Josh Marshall expands his thoughts on yesterday’s GOP debate. I’m not sure I agree with him on all of this. Mitt Romney, for his plastic behavior and weird dog stories, is actually a sound politician with good political skills. Like Hillary Clinton, he has calculated his rise precisely and on schedule and it’s folly to underestimate his candidacy.
Josh Marshall sums it up best:
It’s sort of obvious now that he said it. But I had not quite thought of it that way. The same people now continually raising the stakes on the price of redeployment from Iraq with increasingly lurid tales of genocide, ethnic cleansing and regional implosion are pretty much exactly the same people who gamed us into this mess in the first place with another bunch of fairy tales.
And WTF is up with Romney? Is this the best Mitt can do:
Please, will a serious Republican step up aside from Ron Paul?

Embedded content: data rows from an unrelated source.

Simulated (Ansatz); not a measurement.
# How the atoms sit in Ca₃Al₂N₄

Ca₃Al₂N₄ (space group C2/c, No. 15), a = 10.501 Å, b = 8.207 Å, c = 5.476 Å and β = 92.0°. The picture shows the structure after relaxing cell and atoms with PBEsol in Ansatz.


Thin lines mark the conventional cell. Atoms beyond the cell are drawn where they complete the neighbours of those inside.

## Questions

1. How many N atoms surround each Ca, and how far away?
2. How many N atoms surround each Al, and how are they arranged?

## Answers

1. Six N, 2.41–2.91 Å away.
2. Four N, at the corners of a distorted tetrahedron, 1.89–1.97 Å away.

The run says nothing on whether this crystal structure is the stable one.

Check out the latest weirdness from the Romney camp. We really don’t need more lawbreakers in the White House. This is the second or third Romney staffer with criminal legal issues.
(via Atrios)
People are railing on these stories individually, but together they’re even worse. On one hand, we have the Politico, a political web site founded by former Washington Post editors, reporting that Romney had a $300 makeup bill. Who the hell cares?! They go on TV. They’re going to spend before major appearances. Even if they spend a lot on how they look, it’s NOT IMPORTANT!
Glenn Greenwald has a good rundown and makes two excellent points. First:
One of the reasons why vapid petty-personality “journalism” of this sort has so disadvantaged liberals and so advantaged right-wing fanatics is because the latter are not only willing, but droolingly eager, to exploit these sorts of themes, while liberals in general are highly reluctant, almost embarrassed, to do so. Thus, even after months of John Edwards being mauled in every media venue as a result of the Pulitzer-worthy haircut “scoop” by The Politico’s Ben Smith, these are representative reactions by liberals to the Romney “story”:
Kevin Drum, Washington Monthly:
MAKE IT STOP….From the front page of The Politico on Monday: . . . Seriously. Can we just stop this stuff? Does anyone really think that the problem with presidential campaign coverage is that it isn’t vapid and half-witted enough already? Jeebus.
Melissa McEwan, Shakespeare’s Sister:
OMG — Who GIVES a Shit?!
I swear to the fates, if there’s ever a museum of internet journalism, celebrating the best the web has to offer, The Politico would best be represented by a turd in the unfinished basement bathroom.
The only remotely non-critical reference I can find to the Romney story is this seven-word statement from Oliver Willis, which seems more satirical than anything else.
Absolutely right. I’m not playing for a team, I’m just upset that this stuff is on the news at all.
Greenwald’s also points out that as of right now, because of the relentless media pursuit of the Edwards’s haircut story, more people know about Edwards’s haircut story than knew that Saddam was not connected to 9/11 at the start of the war. Think about that. It almost makes me cry, I’m so angry at that. Read the rest of his post, it’s worth it.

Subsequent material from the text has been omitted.